Friday, February 25, 2005

Results r coming! good luck!

Feeling kind of nervous that e results r coming. This feeling haven't totally kicked in yet, cos basically they haven't announce when e results will be coming. But feeling v worried and scared. This time i really don't think i can make it. This time the feeling is so strong that i don't know wat to do. The irony of everything is i know this time i would do badly, but i haven't truly believe in my backup plan. Honestly if i fail this time, i really don't know wat to do.

I don't want to cry! I don't want to regret this path i have taken two years ago. I don't want to laugh at myself in the future for crying now. For feeling so sad. This is jus a small step. Even if i fail it would be a small failure. I want myself so much to believe this. But i m afraid i may not be able to do that.

For people who r reading this, please don't ask me my results. Please give me some time alone. When i feel brave enough i will tell u myself. And please don't spread my results if ur know it.

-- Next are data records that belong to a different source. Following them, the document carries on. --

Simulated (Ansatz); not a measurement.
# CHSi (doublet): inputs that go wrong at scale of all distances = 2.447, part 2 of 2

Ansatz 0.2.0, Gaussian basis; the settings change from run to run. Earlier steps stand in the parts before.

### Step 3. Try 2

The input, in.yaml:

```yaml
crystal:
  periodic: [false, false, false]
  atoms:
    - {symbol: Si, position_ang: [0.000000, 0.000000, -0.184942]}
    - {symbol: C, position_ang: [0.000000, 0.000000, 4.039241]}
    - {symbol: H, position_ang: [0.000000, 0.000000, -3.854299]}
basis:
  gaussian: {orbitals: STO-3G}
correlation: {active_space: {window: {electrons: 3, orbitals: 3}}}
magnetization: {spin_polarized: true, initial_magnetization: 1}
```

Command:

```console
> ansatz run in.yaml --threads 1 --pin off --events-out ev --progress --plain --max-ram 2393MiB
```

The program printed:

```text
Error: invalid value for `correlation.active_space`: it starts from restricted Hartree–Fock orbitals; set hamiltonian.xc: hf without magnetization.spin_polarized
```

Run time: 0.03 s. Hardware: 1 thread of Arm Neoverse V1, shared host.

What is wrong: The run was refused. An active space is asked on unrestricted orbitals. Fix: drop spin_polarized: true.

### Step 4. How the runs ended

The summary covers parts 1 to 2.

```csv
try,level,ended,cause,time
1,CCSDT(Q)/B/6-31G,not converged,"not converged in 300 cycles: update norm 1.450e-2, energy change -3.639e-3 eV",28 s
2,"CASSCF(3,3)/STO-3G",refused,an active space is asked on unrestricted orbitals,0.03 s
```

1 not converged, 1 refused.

A selfish thought but i really don't want to fail alone. If it is possible i hope everyone can pass together, but honestly if i fail i don't want to fail it alone. I don't want to feel helpless and lonely. This two emotions r strong emotions that i don't want to feel. Feeling helpless is bad enough. But feeling that nobody can understand u that is the worst. Although my mom says it is ok if i fail. But i doubt she really means it. Afterall, i don't think she actually truly believe that i will fail. Hopefully a wk from now ur would hear happy news from me. The hope is little, but i hope a miricle happens.

To those o'level students.. Good luck! Don't aim too high, then ur won't feel too sad.